Clustering by using Locality sensitive hashing *after* Random projection It is well known that Random Projection (RP) is tightly linked to Locality Sensitive Hashing (LSH). My goal is to cluster a large number of points lying in a $d$-dimensional Euclidean space, where $d$ is very large.

Questions: Does it make sense to cluster the points via LSH after having reduced the dimensionality of their input space by using first RP? Why yes/no? Is there any redundancy in the combined use of RP as dimensionality reduction method before LSH as clustering method?
 A: For clustering large datasets in high-dimensional spaces, it is pretty standard to proceed in two steps, first reducing the dimension and then clustering the new data points in the dimension-reduced space. This is mainly done for performance reasons and because clustering is quite sensitive to the curse of dimensionality. In your case, you want to do the first step (dimensionality reduction) with random projection and the second step (clustering) with LSH. Thus, in principle, this is a reasonable plan.
How good this works depends of course on the data set and the particular methods you use for random projection and for LSH.
The problem is that it is difficult to evaluate the results, because there is no definition of "correct" clustering, and the clustering evaluation metrics are, in my experience, not very helpful. Anyway, maybe you have a way to check the quality of your clustering, and if it is only via evaluation metrics of your higher-level goal (CTR, ROI, ...). Of course, this could involve an unjustifiable effort.
Concerning your question about redundancy:
Hashing is often very fast. If, in addition, you know that your LSH is not particularly sensitive to the curse of dimensionality, the reduction in dimension before hashing might not be necessary.
Some final remarks:

*

*LSH methods are, in my experience, not optimal clustering methods, but if you want to substitute them with standard clustering methods, runtime performance may quickly become a problem.

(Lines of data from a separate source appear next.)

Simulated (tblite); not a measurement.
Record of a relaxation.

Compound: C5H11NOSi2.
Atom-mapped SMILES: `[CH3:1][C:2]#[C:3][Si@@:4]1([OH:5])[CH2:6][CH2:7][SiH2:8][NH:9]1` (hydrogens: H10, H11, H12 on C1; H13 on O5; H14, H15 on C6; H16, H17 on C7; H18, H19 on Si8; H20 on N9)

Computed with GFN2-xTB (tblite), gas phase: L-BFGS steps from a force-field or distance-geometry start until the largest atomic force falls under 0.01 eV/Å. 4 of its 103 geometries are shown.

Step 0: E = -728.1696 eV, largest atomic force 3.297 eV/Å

*I have had good experiences in similar situations with UMAP followed by e.g. HDBSCAN. UMAP is very good in preserving the grouping of the data, also with strong dimensionality reduction. This is even the case when reducing to two dimensions, which is why it is also a popular visualization tool. Because it is nonlinear, it does this much better than random projections. Another possibility would be t-SNE. However, both are, of course, much slower than random projections.

*Very fast clustering, appropriate for high dimensional spaces, is also provided by BIRCH if the option n_clusters is set to None.

*Dimensionality reduction always reduces the information in your dataset. If $n$ is the dimension of the reduced space and $m$ the size of your data set, then, according to the Johnson–Lindenstrauss lemma, the ratio $\frac{n}{log \;m}$ should not become too small.